Charlottetown launches survey about single-use plastics at 'critical time'
The city of Charlottetown is asking residents and businesses to complete recently launched surveys aimed at gauging the current attitude toward single-use plastic.
Single-use plastics, such as straws and take-out food containers, are manufactured for the purpose of being used once and make up about a third of the three million tonnes of plastic waste generated by Canadians annually, officials with the city said.
"This survey comes at a critical time you know, with the province banning plastic bags. So, the city, us being a coastal city, we see the effects very close to our municipality — the effects of what plastics are doing to our waterways," said Coun. Terry MacLeod, chair of the environment and sustainability committee.
The new rules prohibiting businesses from offering single-use plastic bags at the checkout has been in place since July 1.
MacLeod said since the bag ban came into effect the city has received calls about single-use plastic.
I think the bags is just the tip of the iceberg.
— Coun. Terry MacLeod
"People seem to be talking more in community groups, meetings they're at and they also say, 'Well what are you doing?'" he said.

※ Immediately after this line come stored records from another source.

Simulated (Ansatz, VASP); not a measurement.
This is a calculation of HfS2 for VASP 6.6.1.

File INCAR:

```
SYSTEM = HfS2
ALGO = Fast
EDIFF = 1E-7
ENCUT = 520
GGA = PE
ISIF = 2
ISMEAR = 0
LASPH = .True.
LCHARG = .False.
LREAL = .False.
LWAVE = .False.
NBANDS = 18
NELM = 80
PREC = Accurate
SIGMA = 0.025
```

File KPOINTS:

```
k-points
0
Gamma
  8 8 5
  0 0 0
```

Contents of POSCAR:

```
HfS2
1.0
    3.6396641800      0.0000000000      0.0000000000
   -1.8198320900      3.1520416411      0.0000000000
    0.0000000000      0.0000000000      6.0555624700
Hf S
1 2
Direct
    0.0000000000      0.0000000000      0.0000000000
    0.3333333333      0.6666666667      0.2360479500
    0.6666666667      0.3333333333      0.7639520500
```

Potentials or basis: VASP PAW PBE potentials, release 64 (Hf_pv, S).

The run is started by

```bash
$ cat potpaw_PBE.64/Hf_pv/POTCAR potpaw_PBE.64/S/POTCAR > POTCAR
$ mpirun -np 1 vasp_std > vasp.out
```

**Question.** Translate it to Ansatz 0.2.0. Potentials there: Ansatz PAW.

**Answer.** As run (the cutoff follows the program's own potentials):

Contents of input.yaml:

MacLeod said he is working closely with event organizers to use alternatives to single-use plastics. City hall has been using metal forks for lunches and have already gotten rid of plastic bottles in city facilities.
2 versions of the survey
There are two versions of the survey both aimed at single-use plastic in the city, with one geared toward residents and the other for businesses in the area.
Data and feedback collected from the surveys will help the city get a sense of some of the challenges people and businesses are facing in reducing single-use plastic and may help shape future policy, MacLeod said.
Data and feedback collected from the surveys will help the city get a sense of some of the challenges in reducing single-use plastic and may help shape future policy, says Coun. Terry MacLeod. (Sarah MacMillan/CBC)
"The ultimate goal is to help them to transition to doing more about single-use plastic," MacLeod said.
"I think the bags is just the tip of the iceberg and I think we're going to be heavily involved in ways we can, you know especially with straws and take-out containers … we should be able to do a better job with that."
Gathered information will also help shape a community education campaign around single-use plastics.
Those that complete the anonymous survey will have the option be entered in to win a $200 Visa gift card. The deadline to complete the survey is Aug. 29.
The survey can be taken online at the city's website or a printed copy can be picked up at city hall.